There are four types of jointly owned property: Joint Tenancy with Right of Survivorship, Tenancy by the Entirety, Tenancy in Common and Community Property. I will give a short description of each along with some positive features and some negative considerations.
- Joint Tenancy With Right of Survivorship. This type of co-ownership can
exist between two or more people regardless of whether they are related by blood or marriage. On the death of one of the joint owners, the other co-owners immediately own the entire asset. The deceased joint owner owns nothing and nothing passes through his or her estate. As long as there are surviving joint owners the asset will automatically be owned by the surviving joint owners on the death of one of them. For this reason, property that is jointly owned with right of survivorship is not subject to probate administration except on the death of the last joint owner that was living. This result can also be avoided. This type of ownership is popular because of its apparent simplicity and because it can be used to avoid probate. Joint ownership with right of survivorship does qualify for the Federal Estate and Gift Tax Marital Deductions. Joint Tenancy does have some “pitfalls.” It can create estate tax problems in very large estates. It can also give rise to disputes between family members who own property jointly. A joint owner cannot sell property he or she owns as long as the other tenants are alive (without their consent) and this also is true if a joint owner tries to use his or her interest as collateral for a loan.

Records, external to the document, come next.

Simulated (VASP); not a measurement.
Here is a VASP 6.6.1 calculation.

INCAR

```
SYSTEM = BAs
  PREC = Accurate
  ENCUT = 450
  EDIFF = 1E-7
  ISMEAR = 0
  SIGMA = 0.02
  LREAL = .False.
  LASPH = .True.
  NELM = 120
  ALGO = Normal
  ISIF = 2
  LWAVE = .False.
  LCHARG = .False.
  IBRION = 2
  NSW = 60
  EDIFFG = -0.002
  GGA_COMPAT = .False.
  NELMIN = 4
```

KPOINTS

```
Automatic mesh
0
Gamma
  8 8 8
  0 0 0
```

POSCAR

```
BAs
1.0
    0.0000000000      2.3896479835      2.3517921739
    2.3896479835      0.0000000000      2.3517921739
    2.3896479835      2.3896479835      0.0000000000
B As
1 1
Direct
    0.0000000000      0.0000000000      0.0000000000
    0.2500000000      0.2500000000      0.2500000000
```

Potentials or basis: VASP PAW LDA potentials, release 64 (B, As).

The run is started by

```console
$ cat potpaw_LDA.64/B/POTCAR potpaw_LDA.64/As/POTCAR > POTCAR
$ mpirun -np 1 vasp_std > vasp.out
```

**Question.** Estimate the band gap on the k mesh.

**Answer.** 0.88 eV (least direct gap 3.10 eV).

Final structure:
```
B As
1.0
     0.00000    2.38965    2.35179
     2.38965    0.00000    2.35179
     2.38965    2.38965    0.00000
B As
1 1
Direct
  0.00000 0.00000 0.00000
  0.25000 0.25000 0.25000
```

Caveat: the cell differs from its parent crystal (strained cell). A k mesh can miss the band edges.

- Tenancy by the Entirety. In some ways this form of co-ownership is similar to
joint tenancy with right of survivorship. The first difference is that it is a form of ownership that can exist only between husband and wife. Since Missouri does not, at present time, recognize same-sex marriages, this form of ownership can exist only between traditional, opposite sex couples. When the first co-owner dies the surviving spouse owns the property outright. While both are alive, each spouse is deemed to own the entire property. This fact affords a good deal of protection against the creditors of only one of the spouses. This could happen in the case where, for example, one spouse is a physician who is sued for malpractice. Any assets co-owned by the physician spouse are not available to the creditors of the physician spouse to satisfy the judgment (unless, of course, those assets were placed in a tenancy by the entirety in fraud of creditors – assets transferred into tenancy within a one year period after the entry of judgment would be suspect in this regard). As mentioned, this form of ownership qualifies for the Federal Estate and Gift Tax marital deductions.
- Tenancy in Common. This type of co-ownership can exist between several
Several individuals with varying interests. In other words, the fractional interests in each co-owner do not have to be identical as in the case of joint tenancy with right of survivorship. So you can have three co-tenants in common with one of them owning a 50% interest and each of the others owning, for example, a 25% interest. The fractional interests of the co-owners simply must add up to 1 or 100%. When a tenant in common dies his or her portion does not go to the other co-tenants because there is no right of survivorship. The interest of the deceased co-owner passes to his or her heirs at law (if there is no will or trust) or to the person or persons designated in the deceased person’s will. A tenant in common cannot really sell his or her interest because the interest wouldn’t be very marketable. A tenant in common may be able to force “partition” of the various shares so that each share could be disposed of as the owner of that share wished. Tenancy in common is not a very “wieldy” way to own an asset, real or personal.
- Community Property. There are nine community property states. Missouri is
not a community property state. The community property states are: Louisiana, Texas, New Mexico, Arizona, Nevada, California, Idaho, Washington, and Wisconsin. There may be a right under Alaska law to elect community property. In community property states, each spouse owns half of the “community” which is comprised of everything acquired during the marriage including wages (but usually excluding inherited property from a non-community property state and not including assets previously owned by one of the partners in a non-community property state). On death of a community property owner, his or her share would be taxed (if large enough)under the estate tax laws but the share of the other partner would not. A spouse may dispose of his or her community property share as he or she wishes.